In a crazy tradition of professionalism, Connie promises to personally respond to you. . . eventually

Chilling Thrillers Sunday, Jun 30 2013 

06-12Nightshade-2Stephen Leather is the accomplished author of several thriller series, including the bestselling Spider Shepherd series.

He returns with the newest in the Jack Nightingale occult thrillers in Nightshade, which he based on areal incident that occurred in Scotland when a middle-aged farmer entered a primary school and killed sixteen children and an adult before committing suicide. This case formed the basis that led to a ban on handgun ownership in the UK.

What Leather does spectacularly well is to use the theories for that massacre as the plot line in this chilling novel that is disturbing as it brings a dark twist to the events that feel too real and possible at times.

When Jimmy McBride walks into a school with a double-barrelled shotgun and begins his massacre, he sets into motion a chain of events that lead his brother, Danny, to employ Nightingale. The former cop-turned-private eye reluctantly agrees to look into the case and finds to his horror too many connections to discount.

Police have found evidence of Satanic practices at McBride’s farm, which Danny insists were not present just days before when he visited Jimmy at his farm.

Woven into the story is a young girl who is miraculously revived after being declared dead after a horrible home invasion. Bella claims she’s spoken to people from beyond the grave but a disturbing pattern soon emerges. People who she’s whispered her secrets to start to die and often take others with them in bizarre killings.

Nightingale soon realizes there is much more at work here than appears on the surface, and as he digs deeper he brings his own life into jeopardy.

This is a compellingly told tale that will leave readers sitting on the edge of their seats as the events leading to the haunting prologue start to make a terrible kind of sense that only Nightingale can resolve.


Philip Margolin brings back fan favorite private investigator Dana Cutler, previously seen in his Washington Trilogy series, in the fast-paced legal thriller Sleight of Hand. sleight-of-handjpg-670e1b783e618ea9

Dana will face a fierce opponent: the slick criminal defense lawyer Charles Benedict, a man whose talents include magic tricks–and murder.

Sent to the west coast on the trail of a stolen relic, Dana doesn’t see a connection with the missing medieval scepter until she’s deeply embroiled in the case of the missing wife of millionaire Horace Blair.

The action hinges on the prenuptial agreement signed by Blair and his wife, Carrie, guaranteeing her twenty million dollars if she remains faithful for the first ten years of their marriage. When Carrie disappears the week before their tenth anniversary, Horace is charged with her murder. Surely twenty million is a great motive for murder?

Blair hires Benedict to defend him, not realizing the very man who is responsible for him going free may also be responsible for the murder of his wife.
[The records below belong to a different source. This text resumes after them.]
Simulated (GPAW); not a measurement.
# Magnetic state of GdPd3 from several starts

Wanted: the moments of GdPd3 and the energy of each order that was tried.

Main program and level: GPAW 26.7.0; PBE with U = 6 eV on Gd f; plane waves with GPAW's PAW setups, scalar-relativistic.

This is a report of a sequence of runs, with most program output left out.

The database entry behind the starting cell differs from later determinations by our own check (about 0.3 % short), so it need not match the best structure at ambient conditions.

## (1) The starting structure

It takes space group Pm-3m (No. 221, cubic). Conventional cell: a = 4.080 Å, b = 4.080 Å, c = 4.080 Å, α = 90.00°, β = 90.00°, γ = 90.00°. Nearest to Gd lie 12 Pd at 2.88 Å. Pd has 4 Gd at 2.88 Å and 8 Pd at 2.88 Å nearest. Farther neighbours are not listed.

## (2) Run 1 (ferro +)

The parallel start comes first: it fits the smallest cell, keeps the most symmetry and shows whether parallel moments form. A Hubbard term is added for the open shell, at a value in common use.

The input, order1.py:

Benedict uses sleight of hand to frame Benedict for Carrie’s murder, which is the inspiration for the book’s title. His own motives prove chilling and Dana is determined to bring the lawyer down.

How Dana manages to outwit the psychopath Benedict creates the high suspense that is a hallmark of Margolin’s novels and involves readers in Dana’s hunt to bring down a cunning and cold-blooded murderer.




Lisa Jackson adds a hint of romance to her thriller, Cold Blooded, set in New Orleans and featuring Olivia Bechet, a young woman who has inherited her Grannie Gin’s ability to see through the eyes of a murderer.

When a woman’s slashed and burned corpse is found in a seedy New Orleans apartment, jaded detective Rick Bentz discounts Olivia’s reports of visualizing the bizarre ritual murder in a nightmare.

Bentz has his own demons he’s dealing with, and they certainly don’t include a tendency to believe the supposed sightings of Olivia.

Then the bodies start to pile up, and it’s obvious young college women are being targeted, with Bentz’s own daughter, Kristi, is in the mix.

Suddenly the visions he discounted start to make terrible sense, and Bentz starts to believe Olivia’s visions.

Jackson shows the killer’s point of view, too, which ups the suspense, as The Chosen One focuses in those around Bentz.

When his own brother is thrown into the mix, Bentz doesn’t know where to turn. Is his brother an innocent victim, set up to take the fall for The Chosen One? Or is his brother really the maniac who is terrorizing the area?

For those who like their action mixed with a hint of sizzle, this is a perfect, briskly-paced summer read.